“Encounter” seeks to reveal the deeper layers of personal stories and self-inquiries. The artworks, both presented as an artistic craftsmanship and a means of self-expression, call for the spectators to observe and actively engage in the exploration of the self that are concealed beneath the oftentimes-disguised façade.
Encounter, presented by The Dogma Prize, is a group showcase of fourteen artists applying various media to self-portraiture: from paintings, sculptures, installations to moving images and animation. In order for the artists to uncover, understand and give insights to their personal identity and inner world, Encounter attempts to set a stage where the artists, as individual subjects, observe personal and deep-rooted inner objects through the means of reflection, bringing forth a multitude of duality and unavoidable paradoxes between internal and external realities. The artworks show tensions between growth and destruction, as in the case of Nghia Dang’s installation, exposure and hiding in Dang Viet Linh’s painting, societal discipline and freedom in Tran Quoc Giang’s found objects, or rationality and emotions in Pham Hong’s soft sculpture.
Encounter also encourages reactions through the meeting between the artist and the reality of which he has to cope with, a condition that enables Giang Nguyen’s interdisciplinary artwork to open up and pose questions to the external world, the advance of technology into our future in particular. Through the work, collective visions can be seen yet personal voices can still be heard.
In Truong Minh Quy’s short documentary, he searches for his own identity amidst an extended, larger realm of collective memories, which crosses borders geographically and psychologically. Phan Hoai Nhi and Pham Nguyen Anh Tu use animation and video art to unravel inner thoughts, emotions and experiences of millennial city dwellers in the rat race of urbanization and the omnipresent information age.
When confronted with their own realities, painters Nguyen Van Bay, Nguyen Minh Chau, Nguyen Tan Phat and Vu Ngoc Vinh choose an existential angle – that is individualism versus conformity and the daily struggle of being an artist and being a part of an immediate family, of a societal rigor, or mortal survival amidst the turning of nature’s course.
Looking at the self from the metaphysical perspective, Vu Quang materialized the philosophical abstraction into a sculpture that poses as both a result of craftsmanship and conceptuality.

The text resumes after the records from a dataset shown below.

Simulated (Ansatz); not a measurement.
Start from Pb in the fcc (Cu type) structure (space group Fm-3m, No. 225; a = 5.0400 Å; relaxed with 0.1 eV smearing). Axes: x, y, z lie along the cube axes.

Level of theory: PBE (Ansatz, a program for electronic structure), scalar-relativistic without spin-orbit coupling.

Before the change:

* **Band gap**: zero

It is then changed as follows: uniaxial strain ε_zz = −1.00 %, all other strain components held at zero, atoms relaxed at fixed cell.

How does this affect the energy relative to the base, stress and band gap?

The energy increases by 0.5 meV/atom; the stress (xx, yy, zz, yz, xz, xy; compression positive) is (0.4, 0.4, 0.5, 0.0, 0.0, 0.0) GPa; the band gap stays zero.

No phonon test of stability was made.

It is worthy to notice a spectrum in the choices of medium, tone, form and technique among all the artists. Ultimately, this is a process in which Encounter invites the artists to merge and unify the different parts, leading to an intergenerational pondering on the revelation of the self. In recognizing an effort from younger artists to move away from the traditional application of self-portraiture vis-à-vis painting, one should also consider the fact that artistic expression on canvas is indeed still a prevalent practice in the country. Hence, the resulting showcase aspires to offer a view on a current landscape in which Vietnamese artists from all walks of life celebrate the spirit of creating self-portraiture.
At the other end of the gaze, spectators are encouraged to pose as equal in a capability of inventing their own translations. Free and unattached to any biased or privileged artistic medium, it would invite all to appropriate works for themselves and make use of these in ways that their artists might never have imagined…in this Encounter.